The Obama administration released a warning Monday telling the nation’s landlords that it may be discriminatory for them to refuse to rent to those with criminal records.
The Fair Housing Act doesn’t include criminals as a protected class, but the Department of Housing and Urban Development (HUD) says refusing to rent based on a criminal record is a form of racial discrimination, due to racial imbalances in the U.S. justice system.

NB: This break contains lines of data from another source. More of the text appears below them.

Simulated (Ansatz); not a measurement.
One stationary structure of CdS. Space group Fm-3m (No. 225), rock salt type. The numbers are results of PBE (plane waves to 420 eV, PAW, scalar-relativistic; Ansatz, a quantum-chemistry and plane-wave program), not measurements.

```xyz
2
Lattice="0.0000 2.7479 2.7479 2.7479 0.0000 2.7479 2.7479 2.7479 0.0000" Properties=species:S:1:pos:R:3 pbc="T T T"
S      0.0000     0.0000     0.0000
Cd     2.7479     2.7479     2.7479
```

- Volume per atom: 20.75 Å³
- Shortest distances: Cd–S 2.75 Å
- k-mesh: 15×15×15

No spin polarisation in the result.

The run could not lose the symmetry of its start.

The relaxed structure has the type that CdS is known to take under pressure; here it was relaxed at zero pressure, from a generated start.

“The Fair Housing Act prohibits both intentional housing discrimination and housing practices that have an unjustified discriminatory effect because of race, national origin, or other protected characteristics,” say HUD’s newly-released guidelines. “Because of widespread racial and ethnic disparities in the U.S. criminal justice system, criminal history-based restrictions on access to housing are likely disproportionately to burden African-Americans and Hispanics. While the Act does not prohibit housing providers from appropriately considering criminal history information when making housing decisions, arbitrary and overbroad criminal history-related bans are likely to lack a legally sufficient justification.”
About 25 percent of Americans have some kind of criminal record, which can range from felony convictions to arrests that never led to charges. As HUD correctly notes, criminal history is not equally distributed across racial groups. For instance, while blacks are about 12 percent of the U.S. population, they are about 36 percent of the prison population. Hispanics are also overrepresented behind bars, though to a much smaller degree.